Outlook: Cold comfort for Mars

Unilever and Mars have been waging ice-cream wars for eight years now. Intermittently, the Irish High Court, the Irish Supreme Court, the European Commission, the Office of Fair Trading and the Monopolies and Mergers Commission have been dragged into the fray. Now the European Court of Justice in Luxembourg is about to learn more about the "impulse" ice- cream market and "cabinet exclusivity" than anyone decently ought to know.

The dispute centres around whether corner shops should be allowed to use freezers supplied by Unilever to stock rival brands of ice-cream. To the rest of the world, this might seem an arcane and trifling issue for two such behemoths of the food industry to come to blows over. But when you realise that European ice-cream sales are running at pounds 9bn a year, and that Unilever has a big fat 40 per cent of the market, it is easier to understand why it is applying Magnum force to the argument.

Typically, the Swiss in the shape of Nestle have declared themselves neutral, even though they also ban everyone else's ice lollies from their cabinets, hold a 25 per cent market share and thus have as much vested interest in the outcome as anyone. Unilever insists it has built its market share through hard graft and if Mars really believes the future of the world relies with frozen Bounty bars, then it can fork out for its own freezer cabinets.

Mars retorts that most corner shops have room for only one freezer and since Unilever is the market leader with the biggest range, it is a no- brainer for most shopkeepers. It has chosen Ireland as the battleground because Unilever's market share there is 80 per cent and because the Irish proportionately buy more ice-cream from small shops than anyone else.
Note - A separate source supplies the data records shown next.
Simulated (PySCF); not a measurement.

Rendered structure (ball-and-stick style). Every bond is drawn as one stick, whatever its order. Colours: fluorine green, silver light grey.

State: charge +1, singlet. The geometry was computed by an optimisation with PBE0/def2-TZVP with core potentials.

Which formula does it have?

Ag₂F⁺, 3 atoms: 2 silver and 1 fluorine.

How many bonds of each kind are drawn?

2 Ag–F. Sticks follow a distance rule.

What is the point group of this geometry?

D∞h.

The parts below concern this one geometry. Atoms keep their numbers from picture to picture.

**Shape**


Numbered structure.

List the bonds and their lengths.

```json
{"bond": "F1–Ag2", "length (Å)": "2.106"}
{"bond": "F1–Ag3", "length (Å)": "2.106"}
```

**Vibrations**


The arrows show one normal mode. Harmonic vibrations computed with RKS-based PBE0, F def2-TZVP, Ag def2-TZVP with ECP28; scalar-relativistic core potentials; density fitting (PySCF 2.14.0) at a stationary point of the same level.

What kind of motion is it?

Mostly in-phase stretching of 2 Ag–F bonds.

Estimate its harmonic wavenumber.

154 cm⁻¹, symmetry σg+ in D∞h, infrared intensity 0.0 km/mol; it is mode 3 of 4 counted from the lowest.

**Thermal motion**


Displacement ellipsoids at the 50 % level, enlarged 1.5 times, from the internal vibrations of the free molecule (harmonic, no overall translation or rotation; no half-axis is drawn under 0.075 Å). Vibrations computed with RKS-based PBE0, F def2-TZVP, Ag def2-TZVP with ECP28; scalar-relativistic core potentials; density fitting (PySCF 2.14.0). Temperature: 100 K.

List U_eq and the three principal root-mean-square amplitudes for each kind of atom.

Now Karel Van Miert, the European Competition Commissioner, appears to have swallowed the Mars argument and is about to rule against Unilever. That must bode ill for its market dominance not just in Ireland, but throughout Europe. The last time Unilever was rapped over the knuckles for this it agreed to sell off a fifth of its freezers in Ireland only to discover that it could barely give them away. This time round it will appeal, which should eat up another three years, and hope to get away with surrendering more of its tied freezer estate.

A simpler solution might be for each manufacturer to rent space in the other's freezers. That would get Mr Van Miert off the industry's back, save on lawyers' bills and allow consumers a genuine choice of whether they want a Solero or an Opel Fruit ice-cream bar down the inside of the car seat.